House, Senate Advance WRDA Bills Authorizing $31B Texas Megaproject

This week, the House Transportation and Infrastructure Committee approved bipartisan legislation reauthorizing the Army Corps of Engineers water resources program for two more years, following the Senate Environment and Public Works Committee’s approval of a similar bill last week.

Both committees developed their “WRDA” bills on a bipartisan basis, allowing the House bill to pass committee by voice vote and the Senate bill to pass committee by a vote of 20 to 0.

The House bill is H.R. 7776, and the final version as approved by the committee is not yet available (you have to take the amendment in the nature of a substitute as base text and then incorporate the seven amendments to the “ANS” (1 2 3 4 5 6 7) approved by the committee). The Senate bill as reported from committee is already online (S. 4136). A section-by-section summary of the House bill is here and a section-by-section summary of the Senate bill is here.

The biennial water resources bill authorizes – but does not provide any funding for – specific projects and activities to be carried out by the Corps. The actual funding must be provided by the Appropriations Committees, and the cumulative project authorization totals set by multiple WRDA bills always outpaces the ability of the appropriators to fund those projects, sometimes to a ridiculous degree.

The nonpartisan Congressional Research Service noted in a report last fall that “Numerous studies and projects authorized for construction in previous WRDAs remain unfunded. USACE has an estimated $109 billion construction backlog, as well as authorized but unfunded investigations and operation and maintenance activities.” In the bipartisan infrastructure law enacted two months after that CRS report was written, Congress provided $17.1 billion to the Corps, primarily as a one-time buydown of part of that unfunded backlog. (Note that 109 minus 17 still leaves an unfunded backlog of around $90 billion.)

The regular appropriated funding level for the Construction account of the Corps’ civil works program has varied between $1.7 billion and $2.7 billion per year over the last 20 years:

That funding baseline, extrapolated into the future, makes one of the projects authorized by the new WRDA bills stand out from the others:

That $31 billion Texas project – $19.2 billion federal share, and $11.7 billion non-federal share – is, by far, the largest project authorization anyone can remember seeing in a WRDA bill, ever, by a long shot. If the bill is enacted, that project would, single-handedly, erase the $17 billion of progress made by the bipartisan infrastructure bill towards paying down the old Corps unfunded backlog and push that backlog to new heights.

The name of the project as presented in the bill does not give a precise location, but the Chief of Engineers’ report on the Corps website makes it clear that the project is centered around a massive floodwall protecting Galveston Bay (and thus Houston) from storm surges coming in from the Gulf of Mexico. (Locals call the plan the “Ike Dike” because it was first discussed seriously after Hurricane Ike in 2008.
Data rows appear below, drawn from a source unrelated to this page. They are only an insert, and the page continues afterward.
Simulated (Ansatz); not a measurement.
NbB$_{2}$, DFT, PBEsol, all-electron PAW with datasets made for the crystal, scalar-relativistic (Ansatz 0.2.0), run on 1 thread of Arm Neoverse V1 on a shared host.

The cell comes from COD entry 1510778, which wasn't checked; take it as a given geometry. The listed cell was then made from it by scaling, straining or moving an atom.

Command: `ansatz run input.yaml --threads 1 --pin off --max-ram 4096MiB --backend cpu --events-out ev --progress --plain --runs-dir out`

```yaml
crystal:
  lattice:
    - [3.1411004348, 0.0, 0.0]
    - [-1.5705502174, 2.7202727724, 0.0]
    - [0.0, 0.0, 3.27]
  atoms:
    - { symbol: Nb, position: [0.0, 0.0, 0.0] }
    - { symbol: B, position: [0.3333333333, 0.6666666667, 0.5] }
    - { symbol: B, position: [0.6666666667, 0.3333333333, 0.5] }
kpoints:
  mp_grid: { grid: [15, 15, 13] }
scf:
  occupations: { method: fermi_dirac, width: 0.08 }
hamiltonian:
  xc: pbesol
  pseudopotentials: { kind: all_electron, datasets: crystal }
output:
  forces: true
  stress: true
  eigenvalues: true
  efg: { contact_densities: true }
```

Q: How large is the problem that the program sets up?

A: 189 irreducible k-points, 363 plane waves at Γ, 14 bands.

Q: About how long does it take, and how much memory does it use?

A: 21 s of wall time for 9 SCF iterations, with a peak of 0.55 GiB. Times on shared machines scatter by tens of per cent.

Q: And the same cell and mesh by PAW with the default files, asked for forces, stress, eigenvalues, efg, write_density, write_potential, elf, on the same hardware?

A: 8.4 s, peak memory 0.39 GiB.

A Washington Post article earlier this month discussed the project and noted that “the current $29 billion price, recently increased from $26 billion, is universally regarded as a short-term estimate. The projected cost, calculated in 2020 dollars, doesn’t factor inflation or include a few billion in ancillary construction.”

(Ed. Note: While the Texas project may be justifiable and may even be necessary, its sheer size compared to everything else the Corps has to do on an annual basis probably means that Congress should start looking at new ways to finance climate change megaprojects other than the annual discretionary appropriations process.)